I believe the president truly wants better security and is genuinely moved by the suffering of those families who lost loved ones at the hands of illegals.

But he and his revolving staff were erratic in their demands for wall funds, even as the president kept saying at rallies that the border was a priority. Lacking consistent follow-through, that promise never became legislative reality.

[We’re nowhere near a solution to the immigration crisis, New York Post, March 16, 2019]

Thus I've been exasperated over our immigration-policy stasis, independently of Ann Coulter's venting.  So coincidentally, a couple of days before her column appeared, I had phoned the White House comments line (202-456-1111) to raise the subject, in hopes some of my ire would trickle upward.  Instead of reading verbatim a script, I worked from the following notes, starting with a nod to the (volunteer) comments operator who took my call.
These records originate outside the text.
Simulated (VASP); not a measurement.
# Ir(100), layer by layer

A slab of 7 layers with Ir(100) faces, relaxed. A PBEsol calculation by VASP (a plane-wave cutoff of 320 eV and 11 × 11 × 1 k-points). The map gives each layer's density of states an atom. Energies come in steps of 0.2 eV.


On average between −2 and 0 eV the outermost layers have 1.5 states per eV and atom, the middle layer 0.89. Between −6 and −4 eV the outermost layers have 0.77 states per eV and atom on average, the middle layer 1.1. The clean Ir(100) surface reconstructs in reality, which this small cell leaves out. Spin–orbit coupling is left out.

Thanks.  Hope it’s an interesting job.

Voted for Trump because of immigration

He gave a terrific speech on the subject in August 2016

Delighted when he won – meant the country had a chance to survive as a livable place, instead of descending into Third World conditions, which is where immigration is taking us.

Now increasingly disgusted with how he’s performed on fixing immigration

Failure to immediately cancel DACA

Endorsement of Senator Cotton’s RAISE act, reducing legal immigration, but then failure to push for it when he had the House majority

Current failure to follow-up on ending birthright citizenship for illegal aliens, which he brought up last fall – but there’s never any follow-up

Now there’s the worst thing yet – he’s talking about massive INCREASES in legal immigration

He acts like a cat chasing a laser pointer; he can’t remember why he got elected.

We want and need WAY LESS IMMIGRATION.

He should reread his August 2016 speech and then start performing like he promised.

The operator greeted me and asked for my brief comment.  I recorded my end of the conversation, and you can hear it here.

Probably my comment, about 70 seconds long, wasn't as brief as he hoped, but he didn't cut me off.

Immigration patriots by the hundreds and thousands should be making such calls to the White House.  Collect your thoughts, jot down a few notes, and make the call.  What do you have to lose—besides this country?

If you need some verbal ammo, here's the transcript for that great August 2016 speech.  Or perhaps more conveniently, here's John Derbyshire's executive summary:

The policy specifics of that speech were presented as ten bullet points. Executive summary:

  1. Build a border wall and make Mexico pay.
  2. Illegal border crossers will be detained and repatriated.
  3. Zero tolerance for illegals who commit further crimes.
  4. No federal funding for sanctuary cities.
  5. Enforce all immigration laws.
  6. Suspend issuance of visas to any place where adequate screening can't be done.
  7. Ensure that other countries take their people back when we order them deported.
  8. A visa tracking system for entry and exit to end the visa-overstay problem.
  9. E-verify, stonger and better and more rigorously enforced, to turn off the jobs magnet.
  10. Reforms to legal immigration, orienting it to the interests of Americans.